Angry Birds and Slot Machines

Bishop Thomas J. Tobin - Without a Doubt

So, this past summer I got an iPhone. Not a big deal, you say, but in fact it was a big deal, a huge deal for me. As you know I’ve been and continue to be very wary of all the new technology.

I think it’s out of control. I had a cell phone prior to the new one but it was a six-year-old flip phone that had seldom been used. It lived in my car for six years and I heard it ring three times perhaps. So, the acquisition of a new iPhone was a big deal. If I might paraphrase: “One small step for mankind; one giant leap for Bishop Tobin.”

Now, for the uninitiated let me explain that with the iPhone you can do lots of things. It’s a marvelous little toy. With the iPhone you can access the Internet, send e-mail and text messages, take pictures, keep your schedule, get travel directions, check the weather, follow the stock market and, oh yeah, make phone calls. You can also play games.

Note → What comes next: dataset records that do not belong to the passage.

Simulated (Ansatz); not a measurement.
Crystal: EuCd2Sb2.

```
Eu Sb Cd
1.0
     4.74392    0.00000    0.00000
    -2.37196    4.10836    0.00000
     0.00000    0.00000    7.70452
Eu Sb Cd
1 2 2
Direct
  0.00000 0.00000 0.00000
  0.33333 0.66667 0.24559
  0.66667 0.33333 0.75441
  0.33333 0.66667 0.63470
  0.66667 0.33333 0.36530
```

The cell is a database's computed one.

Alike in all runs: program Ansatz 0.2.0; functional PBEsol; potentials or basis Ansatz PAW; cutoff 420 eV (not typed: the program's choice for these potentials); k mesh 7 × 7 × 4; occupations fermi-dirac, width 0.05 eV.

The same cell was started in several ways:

One of the featured games of the iPhone is called “Angry Birds.” It’s this silly little video game in which you use a slingshot to shoot birds at pigs which are encamped in a variety of settings. The idea is to kill the pigs and destroy their homes. The game is accompanied by cute graphics and catchy music. When I got the phone someone warned me: “Careful – playing Angry Birds can be addictive.” “Fiddlesticks,” I responded.

Well, as of this writing I’m pleased to report that I’ve surpassed all eighteen levels of the game except two. I will insist, however, that I’m not addicted to Angry Birds. Maybe some other people are but I’m not. Really. It’s just a good way to relax and pass some time. But, there’s always that temptation to “fire away” just one more time. Just one more time and I’LL KILL THOSE STUPID PIGS, DESTROY THEIR FORTIFIED HIDEOUTS AND SURPASS MY FORMER POINT TOTAL. BUT I AM NOT ADDICTED!

Sorry, I got carried away.

Playing Angry Birds reminds me of playing slot machines at a casino. Those of you who follow this column know that I occasionally like to visit a casino. I don’t go very often; I don’t stay very long; and I don’t spend very much. I’m too disciplined and cheap for that. And I’m mindful of the pitfalls. It’s true that sitting at the machine, stabbing the button and staring at the spinning wheel can be hypnotic, mind-numbing. (“Fire away!”) And there’s that irresistible temptation to push the button just one more time, spend a few more quarters, and, perhaps, walk away a winner. Seldom happens.

At this point it’s good to remember that the Catholic Church does not consider all gambling to be objectively sinful. It’s morally neutral. Gambling can be a source of relaxation and entertainment; or it can be addictive and harmful. Its moral status depends on the circumstances.

Nonetheless, we all need to be very wary of addictions. They’re not a laughing matter. No one’s completely immune.

According to my dictionary, to be “addicted” is to be “physically and mentally dependent on a particular substance; enthusiastically devoted to a particular thing or activity.”

Some people suffer from debilitating, destructive addictions – to alcohol, drugs, gambling, or pornography, for example. These pathological addictions ruin lives and harm families. We should pray for the people who struggle with these uncontrollable urges and who, despite their courageous efforts, fall again and again. Overcoming these addictions requires professional assistance and spiritual support.

Sometimes, however, we use the word “addiction” more broadly to address those situations with less serious consequences. People can be addicted to, or at least firmly attached to, lots of things I suppose: to shopping, to shoes, to chocolate, to exercise, to television, to texting, to other people, even to religious trappings. Addictions, even to things that are usually normal and healthy, are never good.

The problem with addictions is that they rob us of our human freedom. “The Catechism of the Catholic Church” speaks of the freedom God has bestowed upon mankind: “God willed that man should be left in the hand of his own counsel . . . Freedom is the power to act or not to act, and so to perform deliberate acts of one’s own . . . Freedom characterizes properly human acts.” (Cf. 1743 – 1748)

In simple terms, any habitual attachment that imperils your human freedom to think or speak or act in a positive moral way is a kind of addiction. And that’s wrong, for nothing should compromise the God-given gift, the “glorious freedom of the children of God.” (Rom 8: 21)

The only thing, or better, the only person to whom we should be uncompromisingly attached is Jesus Christ. St. Paul put it this way: “I consider everything as a loss because of the supreme good of knowing Christ Jesus my Lord. For his sake I have accepted the loss of all things and I consider them so much rubbish, that I may gain Christ.” (Phil 3:8-9) Now there’s a guy who has his priorities straight.

Perhaps you could use this reflection for a personal reality check. Ask yourself: In your own lifestyle do you have any habits, attractions, addictions, that limit your freedom, compromise your responsibilities, or hinder your relationship with God or other people? Take a moment; think about it; and get whatever help you need.